Drawing diagrammatic plans for structures such as octagonal houses, a hexagonal anarchist city, and circular centers of equitable commerce, these various architectural utopians applied geometric forms to envision a more just and harmonious society. Highlighting the inherent political capacity of architecture, Irene Cheng showcases how these visionary planners used their blueprints as persuasive visual rhetoric that could mobilize others to share in their aspirations for a better world.
Offering an extensive and uniquely focused view of mid-nineteenth-century America’s rapidly changing cultural landscape, this book examines these utopian plans within the context of significant economic and technological transformation, encompassing movements such as phrenology, anarchism, and spiritualism. Engaging equally with architectural history, visual culture studies, and U.S. history, The Shape of Utopia documents a pivotal moment in American history when ordinary people ardently believed in the potential to reshape society.
Winner of the On the Brinck Prize, 2024
Race and Modern Architecture
Co-edited with Charles L. Davis II and Mabel O. Wilson
Although race—a concept of human difference that establishes hierarchies of power and domination—has played a critical role in the development of modern architectural discourse and practice since the Enlightenment, its influence on the discipline remains largely underexplored. This volume offers a welcome and long-awaited intervention for the field by shining a spotlight on constructions of race and their impact on architecture and theory in Europe and North America and across various global contexts since the eighteenth century. Challenging us to write race back into architectural history, contributors confront how racial thinking has intimately shaped some of the key concepts of modern architecture and culture over time, including freedom, revolution, character, national and indigenous style, progress, hybridity, climate, representation, and radicalism. By analyzing how architecture has intersected with histories of slavery, colonialism, and inequality—from eighteenth-century neoclassical governmental buildings to present-day housing projects for immigrants—Race and Modern Architecture challenges, complicates, and revises the standard association of modern architecture with a universal project of emancipation and progress.

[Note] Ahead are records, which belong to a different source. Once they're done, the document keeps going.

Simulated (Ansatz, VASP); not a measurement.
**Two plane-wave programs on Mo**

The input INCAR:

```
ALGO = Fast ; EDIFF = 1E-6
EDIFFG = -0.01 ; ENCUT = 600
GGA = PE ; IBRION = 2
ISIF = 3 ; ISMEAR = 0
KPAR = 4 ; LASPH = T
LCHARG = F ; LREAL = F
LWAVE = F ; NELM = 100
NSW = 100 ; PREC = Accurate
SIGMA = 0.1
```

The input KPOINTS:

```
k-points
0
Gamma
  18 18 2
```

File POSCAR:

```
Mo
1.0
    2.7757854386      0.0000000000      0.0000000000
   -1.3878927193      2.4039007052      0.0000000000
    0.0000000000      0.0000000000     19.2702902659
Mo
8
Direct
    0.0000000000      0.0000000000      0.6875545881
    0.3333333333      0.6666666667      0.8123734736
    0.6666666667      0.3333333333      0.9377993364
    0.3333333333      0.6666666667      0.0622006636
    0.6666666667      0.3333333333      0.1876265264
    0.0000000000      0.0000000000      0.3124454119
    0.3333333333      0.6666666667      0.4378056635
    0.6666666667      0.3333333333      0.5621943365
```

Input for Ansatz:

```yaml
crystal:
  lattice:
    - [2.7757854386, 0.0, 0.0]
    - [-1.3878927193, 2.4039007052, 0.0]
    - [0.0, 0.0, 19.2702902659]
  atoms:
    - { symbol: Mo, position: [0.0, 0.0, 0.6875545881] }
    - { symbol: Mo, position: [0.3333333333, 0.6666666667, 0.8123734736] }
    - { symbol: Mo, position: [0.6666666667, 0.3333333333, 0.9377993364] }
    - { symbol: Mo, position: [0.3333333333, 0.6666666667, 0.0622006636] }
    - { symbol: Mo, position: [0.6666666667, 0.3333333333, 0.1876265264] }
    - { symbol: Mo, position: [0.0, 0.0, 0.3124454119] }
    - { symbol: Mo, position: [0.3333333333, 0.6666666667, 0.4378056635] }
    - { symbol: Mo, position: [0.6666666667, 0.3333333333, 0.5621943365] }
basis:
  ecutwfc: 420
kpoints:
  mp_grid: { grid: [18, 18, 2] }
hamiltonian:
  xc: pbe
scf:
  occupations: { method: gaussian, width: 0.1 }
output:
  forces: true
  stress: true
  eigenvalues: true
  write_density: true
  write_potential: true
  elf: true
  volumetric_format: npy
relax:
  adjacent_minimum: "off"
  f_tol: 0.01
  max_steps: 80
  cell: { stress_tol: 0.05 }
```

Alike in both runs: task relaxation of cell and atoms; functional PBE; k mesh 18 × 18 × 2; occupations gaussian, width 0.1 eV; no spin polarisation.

The State of Architecture at the Beginning of the 21st Century
Co-edited with Bernard Tschumi
In March 2003, Bernard Tschumi convened forty of the world’s leading architectural designers and theorists – Elizabeth Diller, Peter Eisenman, Zaha Hadid, Steven Holl, Rem Koolhaas, Greg Lynn, Winy Maas, Thom Mayne, Ben van Berkel, Mark Wigley, Alejandro Zaera-Polo, and many others – for a conference at Columbia University. The exceptional array was asked to predict the conversations and directions of architectural practice in the 21st century. Speakers addressed the categories of current architectural discourse – form, aesthetics, material, detail, politics – and questioned their future validity. Other topics included architects’ obsession with the detail, the possibility of practicing a politics of material, the definition of an avant-garde urbanism, the importance of form beyond its aesthetic value, and whether architecture can directly influence the social world. The State of Architecture brings together manifestos, musings, and meditations to capture the key polemics raised by this extraordinary convocation of thinkers.